We don’t know whether ‘Aziz H’ listened to radio plays as he grew up in Yemen. In fact we don’t even know his real name, nor what he looks like. He was unable to get the visa that would have allowed him to come to London to receive his prize as one of the winners in this year’s BBC World Service/British Council International Playwriting Competition. His drama, A Broken Heart in a Warzone, is the first he’s written for radio but he seems to know instinctively how to create character through voice alone, atmosphere through simple cues, drama out of juxtaposing situations.
‘As someone who isn’t a writer,’ he told the competition organisers, ‘I doubted making it to the shortlist.’ That’s what makes this writing award so integral to the World Service and what it stands for. It gives anyone who can write in English the chance to have their work recognised, their voice heard (the winning plays are broadcast around the world to a potential audience of up to 79 million listeners). All the competing writers have to do is come up with a script of approximately 8,000–10,000 words (53 minutes of air time max) and send it off to London via the internet. There’s nothing to pay to enter. The only writers not allowed to take part are those who live in the UK.
The competition, held every two years, is a massive judging enterprise with 1,436 entries this year from Rwanda to Romania, Belgium to Botswana. I make no apology for mentioning it each time it comes around as the plays it produces have an edge, a quality that is usually quite raw, because the writers are often first-timers, yet always deeply felt and original. The stories they tell deal with classic dramatic themes — love, sex, adultery, crime, punishment, a change of heart, poverty and upheaval — but there’s always something different about them, another atmosphere or tone, sometimes challenging, usually surprising.
Aziz H’s script, which took the prize for English as a second language, is not, as you might anticipate from the news reports from Yemen, a dark, doomy, politically driven insight into his war-torn homeland. (The other prizes are for English as a first language, won by Colette Victor from Belgium, and a special award dedicated to the memory of the Bulgarian journalist Georgi Markov, who was murdered in 1978 with a poison-tipped umbrella spike, which was given to Bode Asiyanbi from Nigeria.) As you’ll discover if you tune in (or catch up), it’s a light-hearted crime caper, set amid the sound of gunshot and the shriek of jet bombers, that is also subtly streaked with melancholy.

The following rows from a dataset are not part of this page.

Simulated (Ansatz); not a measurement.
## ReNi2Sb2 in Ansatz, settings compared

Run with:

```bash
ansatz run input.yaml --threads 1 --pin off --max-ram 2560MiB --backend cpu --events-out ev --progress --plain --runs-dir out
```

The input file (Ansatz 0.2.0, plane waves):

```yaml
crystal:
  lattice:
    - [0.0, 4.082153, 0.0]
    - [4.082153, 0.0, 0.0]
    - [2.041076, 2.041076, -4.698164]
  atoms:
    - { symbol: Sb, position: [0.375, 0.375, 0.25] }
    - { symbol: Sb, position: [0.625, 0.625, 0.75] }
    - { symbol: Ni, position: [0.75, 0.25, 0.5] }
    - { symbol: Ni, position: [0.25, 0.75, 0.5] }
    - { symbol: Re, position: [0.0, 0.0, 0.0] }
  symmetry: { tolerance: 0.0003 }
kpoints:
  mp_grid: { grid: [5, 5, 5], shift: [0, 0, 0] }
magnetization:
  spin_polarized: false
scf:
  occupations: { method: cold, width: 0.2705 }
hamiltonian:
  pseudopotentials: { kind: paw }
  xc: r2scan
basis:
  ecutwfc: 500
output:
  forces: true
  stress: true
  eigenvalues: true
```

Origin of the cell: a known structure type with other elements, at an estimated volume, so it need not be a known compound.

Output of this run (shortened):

Ali and Hatem are a pair of incompetent petty thieves using the airstrikes as an excuse to pick their way into houses emptied of people because of fear of the bombs. They, in contrast, are waiting impatiently for the strikes to begin so they can get to work. One day, while casing a house looking for booty, Hatem falls and hits his head, slipping on what they later discover to be a pool of blood. Has the house been hit, is this a casualty of the war, and, if so, where’s the body?
Meanwhile Dalia, a bored, frustrated wife, is indulging in an adulterous affair with Rami, the local inspector of police, when her husband Khalid discovers them. Elsewhere in town there’s a lion on the loose, which has escaped from the zoo after a bomb explosion. To weave his threads together, Aziz H takes us on a quite unexpected ride into the imagination, both domestic and fantastical.
The play was directed by Marion Nancarrow, who has for many years championed the continuation of the prize (which was set up in the late 1980s) but who has just retired. Fingers crossed it survives the BBC’s money-driven makeover that is cutting swathes through the traditional broadcast schedules, introducing more repeats and fewer original programmes.
We’re being urged every minute of the day to listen to more podcasts, and via BBC Sounds. Addicted to Sex, for example, a ‘box set’ of six 20-minute episodes, does exactly what it says on the lid, giving us the frank confessions of sex addicts. The first episode includes ‘an incredibly rare interview’ with Neila, originally from central Asia, who talks candidly about her obsession with masturbation (‘you’re going to hear that word a lot’).
We are warned that the interviews will be ‘barely edited’, that there will be ‘no BBC bleeping here’, that ‘you’ll know everything we [the producers] know’ — ‘because we think it helps you understand the people you’re listening to better’. But here we are in an investment bank in the early 2000s, with Neila, who’s grown up in a ‘traditional’ family and knows nothing about sex. Most of her colleagues are male; they’re all competing for promotion. There’s a lot of ‘subtle bullying’. Tell me something I didn’t already know. Take me back to Neila’s home village. Explain how she ended up in London and in banking. Don’t just give me descriptions of how she feels. And try to come up with a title that doesn’t simply speak to taglines.